The proposed site for the compressor “is just 9.2 miles from Boston in a heavily populated area with six nearby schools (1,700 students), elderly housing, a nursing home, a mental health facility, and the Fore River Bridge, which carries 30,000 vehicles daily, all of which would be vulnerable in a gas pipeline explosion,” the professors said in a BC news release.
The briefing begins at 10 a.m. in the Murray Function Room, Yawkey Athletics Center, Campanella Way, in Chestnut Hill (Newton). For more information, e-mail firstname.lastname@example.org.
Elswhere, the city of Beverly is looking for input from the public as it begins a yearlong process of creating a new master plan. A kickoff “Listening and Visioning Workshop” is scheduled for 7 to 8:30 p.m. Tuesday at the senior center, 90 Colon St. Local master plans typically outline how a community hopes to evolve in areas ranging from housing and transportation to recreation. Beverly’s current plan was approved in 2002. Visit plan.beverlyma.gov.
The town of Winchester is also working on a new master plan, and its Town Common Task Force is holding a gathering on Tuesday to collect public input on what it should include. The gathering is scheduled for 7 to 9 p.m. at Winchester High School. JM Goldson, the town’s master plan consultant, is taking input only through early June. Visit winchester.us/calendar.
Fun stuff: The town of Maynard is holding a community celebration on Friday to mark the reopening of its Bike Share station at the Mill & Main Place development, off Main Street. “Zagfest” will be held from 2 to 3:30 p.m. Maynard joined Minuteman Bike Share, a regional program serviced by Zagster that also includes Acton, Concord, and Lexington, last fall. Visit bike.zagster.com/minuteman.

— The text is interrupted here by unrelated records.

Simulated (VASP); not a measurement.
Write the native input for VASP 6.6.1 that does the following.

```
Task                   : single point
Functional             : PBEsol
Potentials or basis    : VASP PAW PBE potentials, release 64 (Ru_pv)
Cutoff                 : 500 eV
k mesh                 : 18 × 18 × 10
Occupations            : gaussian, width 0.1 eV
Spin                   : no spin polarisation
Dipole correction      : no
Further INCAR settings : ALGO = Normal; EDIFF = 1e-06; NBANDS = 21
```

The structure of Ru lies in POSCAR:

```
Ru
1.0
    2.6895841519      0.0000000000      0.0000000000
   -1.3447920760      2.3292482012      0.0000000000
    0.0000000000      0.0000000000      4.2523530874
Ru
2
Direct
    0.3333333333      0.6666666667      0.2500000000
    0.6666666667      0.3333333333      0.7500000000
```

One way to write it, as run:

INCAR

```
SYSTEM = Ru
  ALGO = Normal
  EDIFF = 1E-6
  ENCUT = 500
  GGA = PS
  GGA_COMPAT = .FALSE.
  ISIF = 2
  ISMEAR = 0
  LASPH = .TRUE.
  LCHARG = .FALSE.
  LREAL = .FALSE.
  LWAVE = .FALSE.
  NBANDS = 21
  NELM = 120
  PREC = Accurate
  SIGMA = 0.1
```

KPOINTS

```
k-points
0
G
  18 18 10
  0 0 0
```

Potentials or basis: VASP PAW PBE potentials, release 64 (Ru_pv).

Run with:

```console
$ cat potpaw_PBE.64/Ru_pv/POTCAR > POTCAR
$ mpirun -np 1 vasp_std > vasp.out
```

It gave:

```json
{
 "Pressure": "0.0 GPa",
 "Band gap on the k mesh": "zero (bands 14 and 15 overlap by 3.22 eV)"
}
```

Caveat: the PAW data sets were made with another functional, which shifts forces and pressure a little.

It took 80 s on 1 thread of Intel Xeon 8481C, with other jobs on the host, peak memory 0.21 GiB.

It’s also “Bay State Bike Week” through Sunday, with events planned around the state including several on the Cape sponsored by the Cape Cod Commission. Visit capecodcommission.org.
In Newton, the Linda Plaut Newton Festival of the Arts (newly named in memory of the late director of the mayor’s office of culture) runs through May and June with events including music, performance, art, movies, Porchfests, and Village Days. A highlight this week is Bizet’s opera “Carmen” by the Commonwealth Lyric Theater on Friday and Saturday at 7:30 p.m. and Sunday at 3 p.m. at Newton City Hall, 1000 Commonwealth Ave. Visit commonwealthlyrictheater.com and newtoncommunitypride.org.